We’ve been working recently with a client, on a solution, revolving around crunching large volumes of data. The scale of data meant that even on a large cluster the computation takes many hours. The usual mode of operation for these compute jobs is to set them off in the evening, and return the next working day to see the results. I was working with them to capture some engineering figures and statistics to assess the performance and opportunities to optimise or re-design. It was in this work that I realised that many of the tools we provide in the NetKernel Management Console are design to work realtime, and that by the next morning their value was reduced.
One of our core guiding principles in NetKernel is that as much of the inner workings and state is exposed as possible. We learned this early by observing users with a partial mental model of resource oriented (ROC) abstraction making guesses about what was happening, or more often what was not happening as expected. As such it is very valuable to have a live NetKernel instance with access to the introspection tools not just whilst developing, but also in testing and production environments to varying degrees.
These introspection tools also provide valuable insight during a tuning or evaluation cycle; an evaluation cycle you say? - a process whereby you assess a system not just by hard, pass-fail criteria about it meeting requirements, but by looking for non-intuitive consequences of your decisions, or inklings of future troubles. I realise that an evaluation cycle isn’t a key part of many fashionable development methodologies, such as test driven development, or agile. Evaluation by just the metrics of meeting requirements, and cost, neglect the consequences of technical debt leading to short-termism and sub-optimal outcomes.
The point of this post, however, is that following these principles has lead to the development of a new tool. A tool which allows statistical insight into the past operation of ROC systems in new ways. One tool that has proved very valuable is the endpoint profiler. It captures a statistical profile of all endpoints executed over a period of time, including number of requests processed, number of exceptions raised, average, and cumulative time.

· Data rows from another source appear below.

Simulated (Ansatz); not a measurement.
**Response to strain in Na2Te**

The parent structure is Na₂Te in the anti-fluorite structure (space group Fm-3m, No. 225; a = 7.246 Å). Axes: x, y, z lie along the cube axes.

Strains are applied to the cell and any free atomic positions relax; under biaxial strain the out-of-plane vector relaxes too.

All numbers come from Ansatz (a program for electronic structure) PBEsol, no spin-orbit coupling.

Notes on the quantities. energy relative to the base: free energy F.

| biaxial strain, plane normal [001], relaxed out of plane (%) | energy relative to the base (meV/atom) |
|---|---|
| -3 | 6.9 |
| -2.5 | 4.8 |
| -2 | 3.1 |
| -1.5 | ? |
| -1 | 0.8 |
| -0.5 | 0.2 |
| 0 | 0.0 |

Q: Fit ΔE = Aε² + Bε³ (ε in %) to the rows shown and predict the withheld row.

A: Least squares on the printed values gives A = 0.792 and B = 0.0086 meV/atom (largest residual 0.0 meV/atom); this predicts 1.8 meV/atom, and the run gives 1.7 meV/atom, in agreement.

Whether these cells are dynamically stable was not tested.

The endpoint profiler is great for not only finding performance hotspots within a system, but also in piecing together a picture of what happened - things like number of different types of requests that were executed, and how much caching occurred. It gives a good summary of what has happened inside the system. What it isn’t so good at is getting an external view of how requests were processed. That is where the External Request Profiler comes in.
Here we get a breakdown, keyed by origin transport and resolved internal endpoint, of the request counts with average elapsed and cumulative time. The combination of the two tools - endpoint profiler and external request profiler - provide a statistical view somewhat similar to the visualiser, but without the memory requirements. In fact both profilers run with insignificant effects on both execution speed and memory overhead.